First Posted: 06/01/11 04:54 PM ET Updated: 08/01/11 06:12 AM ET

WASHINGTON (Kevin Drawbaugh) - Twelve big U.S. companies paid far less than the statutory corporate tax rate from 2008 to 2010, despite making substantial profits in that period, said a report released on Wednesday.

With the Obama administration drafting a corporate tax reform plan, the report found General Electric Co, American Electric Power Co Inc, DuPont Co and nine other companies had a negative 1.5 percent tax rate on $171 billion in profits over the three years studied.

"Not a single one of these companies paid anything close to the 35 percent statutory tax rate," said the report from Citizens for Tax Justice, a left-leaning group based in Washington that promised more details later this year.

The White House and Congress are considering an overhaul of the corporate tax system as a partial solution to the federal deficit, projected to hit $1.4 trillion this year.

Critics say tax loopholes promoted by corporate lobbyists and enacted by Congress are to blame for a system that lets companies avoid taxes, usually in perfectly legal ways.

Some business leaders have said they could live with closing some of these loopholes, but in return, they have said they want the statutory tax rate lowered. It is among the highest rates in the industrialized world.

Both President Barack Obama and Republicans want to trim the rate. Obama has said he wants to end enough corporate tax breaks to compensate for the revenue that would be lost from a lower rate. Republicans have blasted that as "tax hikes."

The Business Roundtable, a lobbying group for corporate CEOs, issued a report in April that said U.S.-based companies faced an average effective tax rate of 27.7 percent in the 2006-2009 period, more than their non-U.S. competitors.

The debate promises to go on for months and possibly years. U.S. Treasury Secretary Timothy Geithner last week predicted movement on tax reform later in 2011.

Citizens for Tax Justice produced a report in the 1980s that helped lead to President Ronald Reagan's landmark 1986 tax reforms. Since then, the tax code has become riddled with exemptions, deferrals and other special breaks.

Companies singled out in Citizens for Tax Justice's newest report also included Verizon Communications, Boeing Co, Wells Fargo & Co, FedEx Corp and Exxon Mobil Corp.

'TIP OF ICEBERG'

"These 12 companies are just the tip of the iceberg of widespread corporate tax avoidance," said Bob McIntyre, director of Citizens for Tax Justice, which is working on a broader report covering the Fortune 500 companies.

Elected officials should make "reducing or eliminating the vast array of corporate tax subsidies the centerpiece of any deficit-reduction strategy," he said.

GE spokesman Andrew Williams said the company is "fully compliant with all tax laws. There are no exceptions."

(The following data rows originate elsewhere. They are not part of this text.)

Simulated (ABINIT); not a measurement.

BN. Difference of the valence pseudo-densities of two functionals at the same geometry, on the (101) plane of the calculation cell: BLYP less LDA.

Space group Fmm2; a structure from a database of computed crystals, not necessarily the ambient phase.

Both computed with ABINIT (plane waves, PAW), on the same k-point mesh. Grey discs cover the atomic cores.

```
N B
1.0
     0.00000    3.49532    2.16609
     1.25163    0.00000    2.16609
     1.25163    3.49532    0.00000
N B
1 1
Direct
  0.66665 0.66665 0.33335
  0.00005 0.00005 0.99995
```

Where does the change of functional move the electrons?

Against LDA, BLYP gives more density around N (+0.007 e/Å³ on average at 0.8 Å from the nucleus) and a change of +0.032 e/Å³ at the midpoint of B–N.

He said GE's 2010 tax rate was low because the company lost billions of dollars in GE Capital, its financial arm, as a result of the global financial crisis. "GE's tax rate will be much higher in 2011 as GE Capital recovers," he said.

Citizens for Tax Justice said that in the 2008-2010 period, 10 of the dozen companies studied enjoyed at least one year in which they were profitable, but paid no taxes.

Exxon Mobil had a 14.2 percent effective tax rate over the 3-year period, the highest of the 12 companies cited in the report, according to the group.

Exxon Mobil spokesman Alan Jeffers said, "Our effective tax rate in this country over the past six years has averaged about 32 percent. Last year our total taxes and duties to the U.S. government were $9.8 billion, which includes an income tax expense of $1.8 billion."

American Electric Power and DuPont did not respond to requests for comment. DuPont effectively paid $258 million in taxes in the first quarter of 2011, a 15.2 percent tax rate.

(Additional reporting by Matthew Daily and Ernest Scheyder in New York, Anna Driver in Houston, Scott Malone in Boston; Editing by Richard Chang)

Copyright 2011 Thomson Reuters. Click for Restrictions.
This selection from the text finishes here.